They close our line, but they can’t sever our echoes. Queer hearts pulse — outraged, resilient, unbroken.
July 17, 2025: A Date to Remember
On July 17, 2025, the Trump administration will dismantle the “Press 3” LGBTQ+ youth suicide prevention service on the 988 Lifeline—an expert-trained lifeline that supported roughly 1.3 million queer youth since 2022.
The decision rides on the false pretense of stopping “radical gender ideology” in counselor rooms—political theater at its cruelest.
Their Words, Our Wound
White House officials smear lifesaving care as “encouraging children to embrace radical gender ideology … without parental consent,” even as youth face life or death in isolation . This is violence cloaked in bureaucracy.

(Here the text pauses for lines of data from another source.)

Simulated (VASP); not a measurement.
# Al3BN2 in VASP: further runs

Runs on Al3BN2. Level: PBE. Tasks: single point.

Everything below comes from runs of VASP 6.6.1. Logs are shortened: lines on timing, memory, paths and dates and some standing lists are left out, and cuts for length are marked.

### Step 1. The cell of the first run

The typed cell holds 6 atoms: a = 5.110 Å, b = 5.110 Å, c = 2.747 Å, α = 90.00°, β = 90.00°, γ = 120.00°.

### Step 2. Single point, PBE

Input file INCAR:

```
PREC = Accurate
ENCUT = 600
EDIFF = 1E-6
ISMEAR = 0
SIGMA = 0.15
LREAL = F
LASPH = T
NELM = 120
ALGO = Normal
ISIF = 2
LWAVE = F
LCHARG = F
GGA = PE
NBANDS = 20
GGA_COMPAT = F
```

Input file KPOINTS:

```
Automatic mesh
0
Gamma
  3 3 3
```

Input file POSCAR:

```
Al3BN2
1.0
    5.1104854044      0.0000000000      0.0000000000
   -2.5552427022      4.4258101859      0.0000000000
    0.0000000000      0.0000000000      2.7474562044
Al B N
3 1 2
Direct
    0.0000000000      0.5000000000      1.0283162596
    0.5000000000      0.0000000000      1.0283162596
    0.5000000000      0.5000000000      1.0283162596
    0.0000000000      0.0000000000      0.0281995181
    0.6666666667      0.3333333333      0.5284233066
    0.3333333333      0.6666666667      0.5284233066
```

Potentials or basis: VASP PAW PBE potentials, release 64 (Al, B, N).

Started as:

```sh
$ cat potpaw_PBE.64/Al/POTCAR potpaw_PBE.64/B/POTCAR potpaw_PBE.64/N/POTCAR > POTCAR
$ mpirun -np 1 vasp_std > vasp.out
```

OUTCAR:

Jaymes Black Speaks: Incomprehensible Violence
Jaymes Black, CEO of The Trevor Project, calls the decision “devastating and heartbroken.” “The administration’s decision to remove a bipartisan, evidence‑based service that has effectively supported a high‑risk group of young people through their darkest moments is incomprehensible,” she said.
The Statistics That Haunt Us
- Lesbian, gay, and bisexual teens are over four times more likely to attempt suicide than their cis peers.
- Transgender youth see attempt rates near 40%.
- Half of Trevor Project’s roughly 500,000 crisis contacts last year came via 988’s Press 3 option .
Queer Reflection: Why It Matters Now
Queer reflection isn’t navel-gazing—it’s survival. It’s how we witness each other, testify to our existence, and build lifelines beyond broken systems. As a community, we hold mirrors to our wounds and carve out meaning in mourning. When a government silences our safe spaces, our shared reflections become acts of defiance.
Call to Action: Actively Alive
In the face of erasure, let’s respond with creation:
- Amplify Black’s voice—share her words and demand reintegration of Press 3.
- Donate now to The Trevor Project, Trans Lifeline, and community helplines.
- Reflect publicly—write your story, share your queer reflection as resistance.
- Lobby elected officials—tell them queer youth deserve specialized support, not political targeting.
We hold each other’s reflections so no one fades in the dark. They may cut our lines, but they cannot smother our light.